Tuesday, November 9, 2010

Century 21 Volume 3: Escape from Aquatraz

What I try to do with reviews at this Bookshelf blog is keep it simple and spoiler-free, and let you know whether I'd recommend you pick up a copy of what I just read. Seems to work okay. This time, a brief review of Century 21 Volume 3: Escape from Aquatraz (Reynolds & Hearn, 2010)



I really, really didn't intend to buy this book.

Many months ago, Reynolds & Hearn released the first two editions in a planned ongoing series of reprints from the pages of the '60s British weekly TV Century 21 and its follow-up comics. These were tremendously successful comics for a few years - at the height of Thunderbirds-mania, the title was said to be selling a third of a million a week - but after a while, interest in Gerry Anderson's loosely-linked series ebbed. TV 21, as it was called after 1968, was canceled and merged with Valiant in 1970, having already absorbed its own two or three sister spinoffs. The last of the period Anderson strips, based on the live-action UFO, ran in the comparatively short-lived Countdown. Strips were later created for subsequent Anderson series like Space: 1999 and Terrahawks for the comic Look-In, but these are outside these reprints' purview, which ends with UFO in 1970-71.

What I said about the first two volumes was that they were interesting but deeply flawed. Certainly they're great reproductions of the original comics, on terrific paper, but I don't like the patchy, "best-of" way that the series are presented. For example, here in volume three, there are two Stingray storylines (21 episodes by Alan Fennell and Ron Embleton) from 1965-66, two Fireball XL-5 storylines (10 episodes by Fennell, Mike Noble and Frank Hampson) from 1965, three Thunderbirds storylines (15 episodes by Scott Goodall and Frank Bellamy) from 1968 and much later in 1969, a Captain Scarlet one-off story by Howard Elson and Ron Turner from a TV21 Annual and a later two-part story by Goodall and Noble, plus a couple of Zero X stories and a single UFO done-in-one.

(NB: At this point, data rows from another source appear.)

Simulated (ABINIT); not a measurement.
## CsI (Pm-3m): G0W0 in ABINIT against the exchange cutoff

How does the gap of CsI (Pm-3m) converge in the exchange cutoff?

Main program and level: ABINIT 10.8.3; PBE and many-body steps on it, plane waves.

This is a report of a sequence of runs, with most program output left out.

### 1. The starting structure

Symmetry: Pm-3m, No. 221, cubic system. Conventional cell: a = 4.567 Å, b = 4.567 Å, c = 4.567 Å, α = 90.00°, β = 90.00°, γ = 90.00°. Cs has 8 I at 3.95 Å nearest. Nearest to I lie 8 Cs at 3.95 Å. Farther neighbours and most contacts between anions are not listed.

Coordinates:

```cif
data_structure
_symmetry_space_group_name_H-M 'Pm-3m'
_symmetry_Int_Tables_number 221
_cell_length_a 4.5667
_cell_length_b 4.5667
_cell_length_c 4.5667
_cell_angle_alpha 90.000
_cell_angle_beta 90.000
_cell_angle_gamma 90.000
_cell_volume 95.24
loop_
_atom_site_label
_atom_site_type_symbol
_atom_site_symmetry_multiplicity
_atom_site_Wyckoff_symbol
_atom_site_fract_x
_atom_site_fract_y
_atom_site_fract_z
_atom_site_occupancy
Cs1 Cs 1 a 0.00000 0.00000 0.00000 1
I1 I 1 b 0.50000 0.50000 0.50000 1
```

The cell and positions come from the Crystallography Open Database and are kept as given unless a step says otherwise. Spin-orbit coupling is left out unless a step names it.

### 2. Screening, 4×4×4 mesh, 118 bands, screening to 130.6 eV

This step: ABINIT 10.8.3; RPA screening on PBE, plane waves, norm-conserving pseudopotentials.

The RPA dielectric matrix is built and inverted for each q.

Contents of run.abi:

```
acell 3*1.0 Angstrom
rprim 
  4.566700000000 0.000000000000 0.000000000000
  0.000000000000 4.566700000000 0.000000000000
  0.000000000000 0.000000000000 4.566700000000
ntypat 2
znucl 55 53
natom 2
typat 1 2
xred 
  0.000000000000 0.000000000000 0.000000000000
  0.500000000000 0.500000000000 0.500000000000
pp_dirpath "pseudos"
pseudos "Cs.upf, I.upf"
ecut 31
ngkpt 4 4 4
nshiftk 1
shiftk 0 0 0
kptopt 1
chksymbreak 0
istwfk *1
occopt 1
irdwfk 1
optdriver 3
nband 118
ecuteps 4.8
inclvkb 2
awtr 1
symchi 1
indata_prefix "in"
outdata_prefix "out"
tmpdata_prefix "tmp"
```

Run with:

This is completely maddening. It's like trying to listen to the Beatles catalog by way of a bunch of high-schoolers' randomly-assembled mix tapes. The publisher should have either reprinted all the comic content of each issue chronologically, which would have preserved the occasional crossover episodes, or presented each series on its own - volumes of the complete Thunderbirds, the complete Stingray, the complete Lady Penelope and so on.

But the real bugbear is trying to read the episodes and dealing with the damn issue of the gutter. These Stingray episodes originally ran as a two-page splash across TV21's centerspread, and somehow, despite an exterior margin in this book of two inches, the production department couldn't find the space on the insides of the pages to create a reasonable interior break. Some cavemen in the book trade think that having the negative space caused by interior margins an inelegant and ugly solution. You know what's worse? Being unable to read what you've paid for because word balloons and artwork has disappeared into a gutter.

You've heard this; I said so when I reviewed the fourth volume. But see, the thing is, Diamond, the incompetent distributor who services comic shops, let this copy of volume three fall into a black hole, as they do, and I wasn't planning to see it. It was obnoxious enough when volume four showed up and neither of my major complaints about the series had been addressed over the many months between the first two volumes and it.

(And my blog is that damn important, by cracky, that Reynolds & Hearn should have been paying attention. Yes, I'm joking, but I also resent paying for substandard merchandise in a system where you have to pre-order a book and cross your fingers for fear of the American distributor, Diamond, canceling the order. This has happened more than makes any sense, and yet we wonder why the direct market is falling apart. [Also, where the hell are those Johnny Red reprints that you solicited through Diamond a year ago, Titan?] I prefer pre-ordering a book through a local shop. The system doesn't reward customers like me.)

So anyway, after the fourth book arrived, I told my local shop, the excellent Bizarro Wuxtry in Athens, that I was done with this series, and no matter how much I like the comics, I would not be paying for a volume five, so please don't order one. About two weeks later, the long-missing third volume showed up, and I felt obliged to shell out for it. (Direct market comic shops enjoy the discounts that they do because the books are non-returnable.) We've since got the word that the planned fifth volume has been canceled as the publisher has gone under, but rumors have been circulating that Marcus Hearn, who is, genuinely, a real champion of sixties teevee and for whom I have the greatest respect, hopes to revive the reprints at another company.

I hate that these great comics have been handled this way. There's surely an opportunity to do a proper, complete, warts-and-all reprint, either with or without the original behind-the-scenes "news" articles about the crazy plot machinations from the 21st century, and that's the book I want to buy. I won't be purchasing any other books in this particular series unless they fix the gutter issue and, honestly, since I don't have any confidence that they will, hope to see a proper, complete TV21 archive start up in 2020 or so.